A Rational Function \( H \) Is Continuous And Has A Horizontal Asymptote At \( Y=1 \). Which Of The Following Functions Could Be \( H \)? A. \( H(x)=\frac{x^2-16}{x^2+16} \) B. \( H(x)=\frac{x^2+16}{x^2-16} \)

In the realm of mathematics, rational functions hold a significant position, particularly when exploring concepts like continuity and asymptotes. In this comprehensive guide, we will delve into the intricacies of rational functions, with a specific focus on identifying the correct function given certain conditions, such as the presence of a horizontal asymptote. We will address the question: A rational function $h$ h } is continuous, with a horizontal asymptote at ${ y=1$. Which function could be function $h$ h }? A. ${ h(x)=\frac{x^2-16$x^2+16} } B. ${ h(x)=\frac{x^2+16{x^2-16} }$

Defining Rational Functions

At its core, a rational function is a function that can be expressed as the quotient of two polynomials. Mathematically, it can be represented as ${ h(x) = \frac{P(x)}{Q(x)} }$, where ${ P(x) }$ and ${ Q(x) }$ are polynomial functions, and ${ Q(x) }$ is not equal to zero. The behavior of rational functions is governed by the degrees and leading coefficients of the polynomials in the numerator and denominator, especially when analyzing their asymptotes and continuity.

Horizontal Asymptotes: A Key Characteristic

A horizontal asymptote is a horizontal line that the graph of a function approaches as ${ x }$ tends to positive or negative infinity. It provides valuable information about the end behavior of the function. The existence and location of horizontal asymptotes in rational functions are determined by comparing the degrees of the polynomials in the numerator and the denominator.

Rules for Horizontal Asymptotes

To determine the horizontal asymptote of a rational function, we consider three cases:

1. Degree of numerator < Degree of denominator: In this case, the horizontal asymptote is always at ${ y = 0 }$.
2. Degree of numerator = Degree of denominator: The horizontal asymptote is at ${ y = \frac{a}{b} }$, where ${ a }$ is the leading coefficient of the numerator and ${ b }$ is the leading coefficient of the denominator.
3. Degree of numerator > Degree of denominator: There is no horizontal asymptote. Instead, there may be a slant (oblique) asymptote.

Understanding these rules is crucial for identifying the correct rational function that satisfies the given conditions.

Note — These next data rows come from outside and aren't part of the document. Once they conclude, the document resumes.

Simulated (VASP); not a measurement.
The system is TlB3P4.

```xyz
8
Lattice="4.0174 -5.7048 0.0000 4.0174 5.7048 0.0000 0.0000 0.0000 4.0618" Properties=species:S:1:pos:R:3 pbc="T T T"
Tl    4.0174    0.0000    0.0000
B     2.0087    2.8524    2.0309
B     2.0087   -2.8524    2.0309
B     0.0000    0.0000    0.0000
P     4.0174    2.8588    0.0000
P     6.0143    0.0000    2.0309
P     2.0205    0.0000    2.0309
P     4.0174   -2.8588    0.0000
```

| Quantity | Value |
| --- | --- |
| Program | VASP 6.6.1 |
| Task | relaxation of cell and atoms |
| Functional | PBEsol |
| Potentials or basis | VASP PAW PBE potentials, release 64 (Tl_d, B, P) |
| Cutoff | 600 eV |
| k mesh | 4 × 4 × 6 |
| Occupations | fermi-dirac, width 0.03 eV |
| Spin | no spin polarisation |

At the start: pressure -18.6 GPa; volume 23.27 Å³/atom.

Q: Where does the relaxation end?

Continuity in Rational Functions

Continuity is another essential aspect of rational functions. A function is continuous at a point if there are no breaks, jumps, or holes at that point. For rational functions, continuity is generally maintained across its domain, except at points where the denominator is equal to zero. These points of discontinuity often lead to vertical asymptotes or holes in the graph.

Points of Discontinuity

To find the points of discontinuity, we set the denominator ${ Q(x) }$ equal to zero and solve for ${ x }$. The solutions represent the x-values where the function is not continuous. These points can either be vertical asymptotes or removable discontinuities (holes), depending on whether the factor causing the zero in the denominator can be canceled out by a factor in the numerator.

Analyzing the Given Conditions

The problem states that the rational function ${ h }$ is continuous and has a horizontal asymptote at ${ y = 1 }$. These two conditions are crucial in narrowing down the possible functions. The horizontal asymptote at ${ y = 1 }$ tells us that the degrees of the numerator and denominator must be the same, and the ratio of their leading coefficients must be 1. The continuity condition implies that there are no vertical asymptotes or holes, meaning the denominator should not have any real roots.

Evaluating Option A: ${ h(x) = \frac{x^2 - 16}{x^2 + 16} }$

For option A, ${ h(x) = \frac{x^2 - 16}{x^2 + 16} }$, the degrees of the numerator and the denominator are both 2. The leading coefficients are both 1, so the horizontal asymptote is at ${ y = \frac{1}{1} = 1 }$. To check for continuity, we set the denominator equal to zero:

${ x^2 + 16 = 0 }$

${ x^2 = -16 }$

Since there are no real solutions for ${ x }$, the denominator is never zero, and the function is continuous. Therefore, option A satisfies both conditions.

Evaluating Option B: ${ h(x) = \frac{x^2 + 16}{x^2 - 16} }$

For option B, ${ h(x) = \frac{x^2 + 16}{x^2 - 16} }$, the degrees of the numerator and the denominator are also both 2. The leading coefficients are both 1, so the horizontal asymptote is at ${ y = \frac{1}{1} = 1 }$. However, to check for continuity, we set the denominator equal to zero:

${ x^2 - 16 = 0 }$

${ x^2 = 16 }$

${ x = \pm 4 }$

Since there are real solutions ${ x = 4 }$ and ${ x = -4 }$, the function has vertical asymptotes at these points and is not continuous. Therefore, option B does not satisfy the continuity condition.

Conclusion: Selecting the Correct Function

Based on our analysis, option A, ${ h(x) = \frac{x^2 - 16}{x^2 + 16} }$, satisfies both the horizontal asymptote condition (${ y = 1 }$) and the continuity condition. Option B, ${ h(x) = \frac{x^2 + 16}{x^2 - 16} }$, has a horizontal asymptote at ${ y = 1 }$ but is not continuous due to vertical asymptotes at ${ x = 4 }$ and ${ x = -4 }$. Therefore, the correct answer is A.

In summary, understanding the properties of rational functions, including horizontal asymptotes and continuity, is essential for solving problems like this. By comparing the degrees and leading coefficients of the polynomials in the numerator and denominator, and by checking for points of discontinuity, we can effectively identify the correct function that meets the given criteria. The ability to analyze and interpret these mathematical concepts is invaluable in various fields, making it a crucial skill for students and professionals alike.